David Shih, Tina Chilip, and Hao Feng.
Photo credit: T. Charles Erickson.
Everyone says traveling to North America is a pleasure.
I suffered misery on the ship and sadness in the wooden building.
After several interrogations, still I am not done.
I sigh because my compatriots are being forcibly detained.
Like immigrants everywhere, they also thought of those they’d left behind.
The west wind ruffles my thin gauze clothing.

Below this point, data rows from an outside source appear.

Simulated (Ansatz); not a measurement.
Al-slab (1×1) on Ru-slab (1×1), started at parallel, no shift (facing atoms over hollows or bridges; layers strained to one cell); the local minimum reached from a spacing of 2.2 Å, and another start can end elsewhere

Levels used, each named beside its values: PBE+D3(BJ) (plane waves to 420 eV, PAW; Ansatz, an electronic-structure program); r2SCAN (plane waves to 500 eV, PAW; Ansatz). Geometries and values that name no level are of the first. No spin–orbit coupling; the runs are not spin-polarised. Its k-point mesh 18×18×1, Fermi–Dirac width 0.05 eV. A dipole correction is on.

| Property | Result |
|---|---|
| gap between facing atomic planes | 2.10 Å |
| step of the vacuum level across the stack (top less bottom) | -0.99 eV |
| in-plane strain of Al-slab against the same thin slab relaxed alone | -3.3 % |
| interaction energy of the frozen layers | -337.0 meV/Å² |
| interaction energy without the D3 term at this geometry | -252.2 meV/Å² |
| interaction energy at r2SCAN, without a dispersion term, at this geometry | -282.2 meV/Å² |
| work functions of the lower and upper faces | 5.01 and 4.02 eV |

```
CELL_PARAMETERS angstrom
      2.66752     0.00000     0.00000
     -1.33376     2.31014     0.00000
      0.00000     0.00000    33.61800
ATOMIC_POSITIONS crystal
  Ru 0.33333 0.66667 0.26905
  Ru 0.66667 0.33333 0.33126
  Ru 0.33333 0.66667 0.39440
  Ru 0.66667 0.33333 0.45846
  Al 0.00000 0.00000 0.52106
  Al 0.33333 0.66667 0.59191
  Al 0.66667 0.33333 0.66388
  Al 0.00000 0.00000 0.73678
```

On the hill sits a tall building with a room
of wooden planks.
I wish I could travel on a cloud far away,
reunite with my wife and son…
Some relate the author’s plans for a life in the new land:
Leaving behind my writing brush and removing my sword,
I came to America.
Who was to know two streams of tears would flow
upon arriving here?
If there comes a day when I will have attained my ambition
and become successful, I will certainly behead the barbarians
and spare not a single blade of grass.
All the poems are by men; the women’s barracks burned down in 1940.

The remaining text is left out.